GETTR
Job Description
Challenges you will solve:
- Participate in all stages of infrastructure provisioning, primarily providing the staging and production support.
- Assist in implementation of security best practices and initiatives at all levels of the systems infrastructure.
- Adhere with SRE (Site Reliability Engineering) principles/pillars on incident management and service level objectives.
- Work closely with DevOps engineers to apply/improve the automation scripts and system designs shared by DevOps to improve systems efficiency in production environment.
- Ensure maximum uptime and stability of cloud and on-premises environments, especially in staging and production environments.
- Apply the latest OS and security patches ensuring the compatibility of underlying running application.
- Lead on conducting in the disaster recovery/business continuity (DRBC) routine exercises.
- Handle help desk & JIRA tickets and mitigate any production issues.
- Ensure accurate knowledge base documentation in a timely manner.
Requirements:
- Strong knowledge of secure web app deployments in AWS (4+ years).
- Advanced experience as a Linux or Windows server administrator.
- The ability to work with little supervision; must be self-driven and motivated.
- Experience with continuous integration/continuous delivery (CI/CD) Jenkins and Git.
- Experience with containerized microservices delivered with Docker, Kubernetes (Kops, AWS EKS), or OpenShift 4.x.
- Manage & optimize unified logging system and APM (Application Performance Management) monitoring tools, constantly reduce the MTTR (Mean Time to Recovery).
- Strong experience with hybrid infrastructure systems monitoring and proactive incident management.
- Strong scripting skills using Shell and Python or Go (a plus).

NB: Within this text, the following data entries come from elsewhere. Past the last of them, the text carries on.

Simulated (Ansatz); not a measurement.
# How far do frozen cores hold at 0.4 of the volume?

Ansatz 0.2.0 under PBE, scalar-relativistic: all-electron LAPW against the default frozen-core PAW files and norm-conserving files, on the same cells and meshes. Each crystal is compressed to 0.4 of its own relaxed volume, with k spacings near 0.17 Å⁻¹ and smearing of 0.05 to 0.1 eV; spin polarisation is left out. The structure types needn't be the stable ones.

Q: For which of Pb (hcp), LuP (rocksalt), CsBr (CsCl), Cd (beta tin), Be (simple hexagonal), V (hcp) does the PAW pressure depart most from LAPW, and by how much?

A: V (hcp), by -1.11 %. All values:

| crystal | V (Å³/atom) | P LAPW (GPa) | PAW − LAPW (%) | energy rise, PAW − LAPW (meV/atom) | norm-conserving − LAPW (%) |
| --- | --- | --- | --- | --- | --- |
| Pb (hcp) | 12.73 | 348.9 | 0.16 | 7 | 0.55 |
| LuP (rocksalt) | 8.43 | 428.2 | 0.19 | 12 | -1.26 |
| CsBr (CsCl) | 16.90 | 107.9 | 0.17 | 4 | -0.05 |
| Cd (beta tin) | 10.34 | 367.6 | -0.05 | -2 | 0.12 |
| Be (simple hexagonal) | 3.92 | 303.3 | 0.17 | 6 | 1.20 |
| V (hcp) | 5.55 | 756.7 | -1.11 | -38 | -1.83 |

- Some knowledge of web application programming languages (such as JavaScript, NodeJS, Java, etc.).
- Ability to proactively triage on troubleshooting urgent production issues under high time pressure with precision.
- Experience in working collaboratively with various applications development teams throughout the organization to resolve mission critical problems.
- Excellent written and oral communication skills necessary to produce and process technical documents.
- Excellent problem-solving and analytical skills and the ability to translate business requirements into information systems solutions.
- Experience with IT security.
- Someone who is a team player.
- Familiarity/experience with the DevOps process.
- Professional IT certifications, such as Red Hat Certified Engineer/Windows Server, and AWS certifications (a huge plus).
- Relevant work experience (8+ years), either in software development or IT infrastructure.
- Masters degree in technology related, engineering or computer science (a plus).
- Participate in a weekly on-call rotation (~every 3-4 weeks) as needed.
- Provide mission critical production support in case of an outage during off business hours if necessary.